Teacher who resigned over alleged racist remarks arrested at school on suspicion of trespassing, disorderly conduct

photo by: Nick Krug

South Middle School students hang out on the patio outside the school after early release on Wednesday, Oct. 11, 2017.

Chris Cobb, the former South Middle School teacher once accused of making racist comments in class, was arrested Thursday afternoon after a reportedly drunken outburst at the school.

South students and staff went on lockdown for about 10 minutes Thursday after a former employee, later confirmed as Cobb via Douglas County Jail records, turned up at the school unannounced and began making threatening comments toward staff. District spokeswoman Julie Boyle alerted parents in a phone message around 2 p.m. Thursday that police had removed the individual from the building.
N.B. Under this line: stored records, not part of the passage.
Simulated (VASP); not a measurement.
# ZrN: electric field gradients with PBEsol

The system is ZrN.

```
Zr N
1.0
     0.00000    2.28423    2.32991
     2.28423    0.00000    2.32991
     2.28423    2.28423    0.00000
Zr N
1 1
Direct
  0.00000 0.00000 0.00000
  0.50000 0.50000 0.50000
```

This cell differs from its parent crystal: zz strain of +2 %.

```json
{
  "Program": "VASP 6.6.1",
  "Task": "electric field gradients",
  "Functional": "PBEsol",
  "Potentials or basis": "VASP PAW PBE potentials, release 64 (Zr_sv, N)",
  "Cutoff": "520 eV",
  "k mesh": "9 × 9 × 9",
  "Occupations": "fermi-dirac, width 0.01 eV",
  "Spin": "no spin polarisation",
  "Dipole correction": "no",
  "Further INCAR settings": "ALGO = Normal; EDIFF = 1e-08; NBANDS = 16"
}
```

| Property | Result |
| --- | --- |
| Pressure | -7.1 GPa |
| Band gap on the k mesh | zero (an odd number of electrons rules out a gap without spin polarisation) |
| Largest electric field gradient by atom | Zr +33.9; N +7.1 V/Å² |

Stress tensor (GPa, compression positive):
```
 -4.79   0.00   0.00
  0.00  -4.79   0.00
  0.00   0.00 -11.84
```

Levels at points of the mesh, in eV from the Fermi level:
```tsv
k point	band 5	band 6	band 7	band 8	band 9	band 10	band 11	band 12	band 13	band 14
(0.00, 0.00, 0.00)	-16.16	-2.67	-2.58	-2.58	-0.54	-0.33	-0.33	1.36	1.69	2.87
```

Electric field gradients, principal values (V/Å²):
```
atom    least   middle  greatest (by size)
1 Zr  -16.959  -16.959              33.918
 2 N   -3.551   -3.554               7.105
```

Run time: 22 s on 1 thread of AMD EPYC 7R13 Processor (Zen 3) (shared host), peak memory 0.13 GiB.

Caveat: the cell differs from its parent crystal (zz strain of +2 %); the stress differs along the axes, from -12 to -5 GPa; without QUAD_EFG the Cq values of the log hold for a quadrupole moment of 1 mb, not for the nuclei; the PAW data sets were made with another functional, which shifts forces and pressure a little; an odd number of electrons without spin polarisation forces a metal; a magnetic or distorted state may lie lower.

No one was hurt in the incident, Boyle said. The seemingly drunk individual, whom Boyle did not identify by name, had been talking with a staff member in the school’s main office, reportedly using swear words and making threatening comments, she said.

Later, a spokeswoman with the Lawrence Police Department confirmed that officers were dispatched to South around 1:23 p.m. after reports of an individual being “disruptive” at the school. The incident was confined to the school’s main office, where staff intercepts visitors before granting access to the rest of the building.

One male subject — later confirmed to be Cobb — was arrested on charges of criminal trespassing, interference with duties of a police officer and disorderly conduct, Sgt. Amy Rhoads said in an email to the Journal-World. Rhoads said the individual was taken to the Douglas County Jail for booking.

Cobb, who taught sixth-grade social studies at South, was suspended with pay in fall 2016 after a parent complained that he had made racist comments during class. Administrators then launched an internal investigation into Cobb’s alleged remarks — the details of which were never revealed by the district — and eventually entered into a settlement agreement with Cobb that promised to withhold information about the investigation in exchange for an assurance that the district would not be sued over the matter. Cobb’s identity was later revealed after the Journal-World filed an open records request asking the district to release the settlement agreement.

Cobb, 57, later described that investigation as a “witch hunt” led by district leaders. In a January email interview with the Journal-World, the former teacher said he had been “railroaded” out of his job in the district, where he had worked for 17 years.

He has since denied all wrongdoing while remaining largely silent about the specific allegations against him, and, when asked by the Journal-World earlier this year, Cobb said he could not recall the exact remarks that prompted the allegations in October 2016.

Cobb alleged that the district targeted him because he had written several letters to the Lawrence school board expressing concern about the district’s treatment of its teachers. Cobb, who also served on the local teachers union’s negotiations team, didn’t specify which of his comments might have spurred the district to retaliate against him, however.

The district later said in a statement that it “disagreed” with Cobb’s characterization of the investigation, and it denied taking part in an “orchestrated attack” on Cobb.

Throughout the investigation and its aftermath, Cobb said he received multiple death threats, that his daughters were exposed to “absolutely vile trash” about their father on social media and that he felt like a “pariah” in his own hometown.

“I became a hermit, cutting off most of my social contacts and staying in my house for the most part,” Cobb told the Journal-World back in January.

Aside from Thursday’s arrest, Cobb has no criminal record in Douglas County.

It does not appear that any weapons were involved in the incident that led to the arrest, Rhoads said.

Boyle, the district’s director of communications, said schools are placed on lockdown “when an emergency inside the building places or has the potential to place students or staff in danger.” A lockdown indicates a more severe threat than a lockout, when the potential danger (police activity in the surrounding neighborhood, for example) is occurring outside the building.